Take a moment and look at that album art again. Go ahead.
That’s Neko Case, perched on the hood of a car (is it a GTO? I have no clue), carrying a fucking sword! Ladies and gentlemen, I know it’s early, but let’s go ahead and give Ms. Case the Album Cover of the Year award. “But,” you say, “you’re not here to review her album art. What about the music?”
I’m getting to that.
I’m going to start with the bad stuff first, and you’ll see why in a minute. The last “song” on Middle Cyclone is “Marais la Nuit”, 30 minutes of farm noises, recorded by Neko on an actual farm. Her farm. Again, that’s 30 minutes of nothing but frogs croaking and crickets chirping. This is pretentious and highly unnecessary. It’s really, really annoying.
So what would it take to forgive “Marais la Nuit”? I tell you exactly: it would take the fourteen tracks that precede it. The entire rest of Middle Cyclone is an unparalleled acheivement, a work of stunning beauty that showcases perfectly Neko Case’s myriad talents. Middle Cyclone is so good apart from Track 15 that I have fallen into the habit of listening to it straight through, skipping the final track, and going right back to “This Tornado Loves You.” My Imaginary Secretary has fled the office today, fearing a repeat of the TV on the Radio incident of last year.

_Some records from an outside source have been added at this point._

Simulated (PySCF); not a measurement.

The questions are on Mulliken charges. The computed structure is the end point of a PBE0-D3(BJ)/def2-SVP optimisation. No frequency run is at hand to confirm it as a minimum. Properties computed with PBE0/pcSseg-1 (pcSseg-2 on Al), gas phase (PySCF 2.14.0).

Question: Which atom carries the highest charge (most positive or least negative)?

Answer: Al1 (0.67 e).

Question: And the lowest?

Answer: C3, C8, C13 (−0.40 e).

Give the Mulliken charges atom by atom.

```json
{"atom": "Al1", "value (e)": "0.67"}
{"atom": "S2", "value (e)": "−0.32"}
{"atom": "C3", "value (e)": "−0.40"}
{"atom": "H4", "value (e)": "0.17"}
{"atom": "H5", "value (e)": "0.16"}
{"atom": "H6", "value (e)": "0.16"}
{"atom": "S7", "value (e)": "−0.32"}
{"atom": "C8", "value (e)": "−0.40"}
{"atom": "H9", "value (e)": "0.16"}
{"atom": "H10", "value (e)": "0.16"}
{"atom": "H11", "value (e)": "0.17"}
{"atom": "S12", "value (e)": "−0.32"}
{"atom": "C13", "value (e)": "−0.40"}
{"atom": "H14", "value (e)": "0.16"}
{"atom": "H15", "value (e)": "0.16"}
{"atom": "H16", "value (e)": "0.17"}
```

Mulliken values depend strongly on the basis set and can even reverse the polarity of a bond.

Case’s music is parked (like a car carrying a chick and a big fucking sword) at the intersection of folk, country, pop, and Byrds-style classic rock, and Middle Cyclone, like Fox Confessor Brings the Flood before it, blends those genres into something that is entirely Neko’s. And true to it’s title, Middle Cyclone is all about forces of nature: Neko as a romantic force of nature (she sings “I carved your name across three counties,” on “This Tornado Loves You”) and songs about actual nature, like her cover of Sparks’ “Never Turn Your Back on Mother Earth,” one of the highlights on an album of highlights. Some songs blend both concepts, as on the advanced single, “People Got A Lotta Nerve,” where Neko not only reminds us that killer whales are called that for a reason but also uses the metaphor to embrace a common perjorative for heartbreaking women: “I’m a man-man-man/ man-man-man-eater/ but still you’re surprised-prised-prised/ when I eat ya.” In other words, if you tangle with a woman who car surfs GTOs (we’ll just pretend it’s a GTO, okay?) with a sword in her hand, you shouldn’t be shocked when you get your head chopped off.
Neko’s ferociousness isn’t all turned outward on Middle Cyclone either. The title track is a simple and gorgeous acoustic ditty with nuggets like “did someone make a fool of me?/ For I could show ’em how it’s done” and “can’t scrape together enough/ to ride the bus to the outskirts/ of the Fact that I Need Love”. Case takes the whipped-raw feeling that one sometimes get from romantic entanglements and makes them elemental – a tornado, messy and seemingly undirected, is following you through three counties, destroying everything in its path trying to work its way back to your arms. It’s a metaphorical trick that seems ingrained in Neko Case’s soul, as many of the songs on Fox Confessor follow a similar pattern.
The album is driven by Neko’s voice, one of the strongest and most beautiful in music. She soars on “Never Turn Your Back on Mother Earth,” weeps on “Vengeance is Sleeping,” smirks on “People Got A Lot a Nerve,” and does all of the above on “The Pharoahs,” where she sings, “I want the Pharoahs/ but there’s only men.” Neko’s longtime guitarist Paul Rigby handles most of the arranging, building the music perfectly around the mood of her lyrics. This is carried off to devastating efffect on “Prison Girls,” where Neko sings, “I love your long shadows/ and your gunpowder eyes,” adding that the prison girls have “traded more for cigarettes/ than I’ve managed to express.”
If I seem a bit gushy re: Neko Case, let me tell you why: first off, she deserves it. Nobody sings like Neko Case, and her albums are consistently lovely, substantive works. Secondly, look at the women who get attention in music – you’ve got your Miley Cyruses, your JessicAshlee Simpsons, a smattering of first-name-only R&B girls, your Britney Spearses, and so on and so on. It’s not that there aren’t far superior performers out there; if you dig deeper, you’ll find your Kathleen Edwardses, Anis DiFranco, Regina Spektors, and Neko Cases. Neko Case, for my money, is the best of this underrated crop of women, and Middle Cyclone is strong enough on its own to back up my claim.
If you have a friend who is all about Neko Case and you’re thinking you might check her out, get Middle Cyclone and get it now. If this album is not in my top three at year’s end, I’ll eat a pound of steamed brussel sprouts and chase ’em with a bottle of Boone’s Strawberry Whatthefuck. If you wanna try before you buy, come to my place and we’ll open up a bottle of red wine and make my girlfriend sick of Middle Cyclone (it’ll be a nice break from being sick of The Hold Steady and The National). We can let the beauty of the thing wash over us. But we’ll skip the last track, if it’s all the same to you.